Question: What’s the most important part of a practice session?
- A) Start
- B) Finish
- C) Middle
Before you answer, consider the following story:
A few years ago, students at New Dorp School of Staten Island, NY, were struggling. Test scores were down, dropouts were up. School leaders tried a variety of methods — new technology, new teachers, new programs, you name it. Nothing worked.
Then, in 2008, New Dorp’s leaders came to a realization: students were not failing because they lacked intelligence. They were failing because they lacked the ability to construct arguments, build ideas, and distinguish essential information from nonessential information.
So New Dorp embarked on a bold experiment — they targeted these skills by building the school curriculum around analytic writing, using a proven technique called the Hochman Program. As Peg Tyre reports in The Atlantic:
The Hochman Program would not be unfamiliar to nuns who taught in Catholic schools circa 1950. Children…are explicitly taught how to turn ideas into simple sentences, and how to construct complex sentences from simple ones by supplying the answer to three prompts—but, because, and so. They are instructed on how to use appositive clauses to vary the way their sentences begin. Later on, they are taught how to recognize sentence fragments, how to pull the main idea from a paragraph, and how to form a main idea on their own.
When speaking, [students] were required to use specific prompts outlined on a poster at the front of each class.
- “I agree/disagree with ___ because …”
- “I have a different opinion …”
- “I have something to add …”
- “Can you explain your answer?”
It worked incredibly well. The kids at New Dorp not only got better at writing, they got better at every subject, to the point that New Dorp is now a model for what some are calling the Writing Revolution. (Read Peg’s story here.)
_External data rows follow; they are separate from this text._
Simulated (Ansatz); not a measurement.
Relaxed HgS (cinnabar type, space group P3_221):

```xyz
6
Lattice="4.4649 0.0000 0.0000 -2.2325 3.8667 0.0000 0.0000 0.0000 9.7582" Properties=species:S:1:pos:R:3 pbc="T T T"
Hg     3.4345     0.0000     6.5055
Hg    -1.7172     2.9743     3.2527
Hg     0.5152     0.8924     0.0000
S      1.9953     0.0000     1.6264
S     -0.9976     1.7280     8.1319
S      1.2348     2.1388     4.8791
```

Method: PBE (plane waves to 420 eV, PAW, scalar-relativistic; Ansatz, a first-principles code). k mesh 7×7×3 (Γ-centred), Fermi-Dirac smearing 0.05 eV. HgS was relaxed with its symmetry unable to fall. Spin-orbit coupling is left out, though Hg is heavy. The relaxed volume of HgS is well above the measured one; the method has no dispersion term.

Here’s why: analytic writing is a keystone skill. It is the foundation on which other skills can be built — literally, inside the brain. Improving at analytic writing allowed the New Dorp students to improve at math, science, and social studies because it supports those skills in the same way that a keystone supports a foundation.
Every talent has its keystone skills. Think of a baseball hitter’s ability to identify the speed and location of a pitch. Or a violinist’s ability to precisely match pitch. Or a salesperson’s ability to connect quickly on an emotional level. Or a soccer player’s ability to swiftly “read” a game.
All of these are keystone skills on which larger skills are built. They are exponentially more important to performance than any other skill. After all, it doesn’t matter how beautiful a baseball swing you have, if you can’t tell where the ball is located. It doesn’t matter how great a salesperson you are, if you can’t connect to people.
The strange thing is, keystone skills are easily overlooked and under-practiced. Most of us approach performance the same way New Dorp did in the early days — we try lots of things, in random order, and hope we get better
Instead of merely hoping, you should be highly strategic about planning practice sessions around keystone skills. Spend time analyzing the skill you want to build. What’s the single most important element? What is the move on which all your other moves depend? Then structure your practice around the keystone.
To return to our original question: What’s the most important part of a practice session?
The answer is D) None of the above.
Because the most important time of a practice session is before it begins, when you take time to figure out the answer to a simple question: what’s your keystone skill?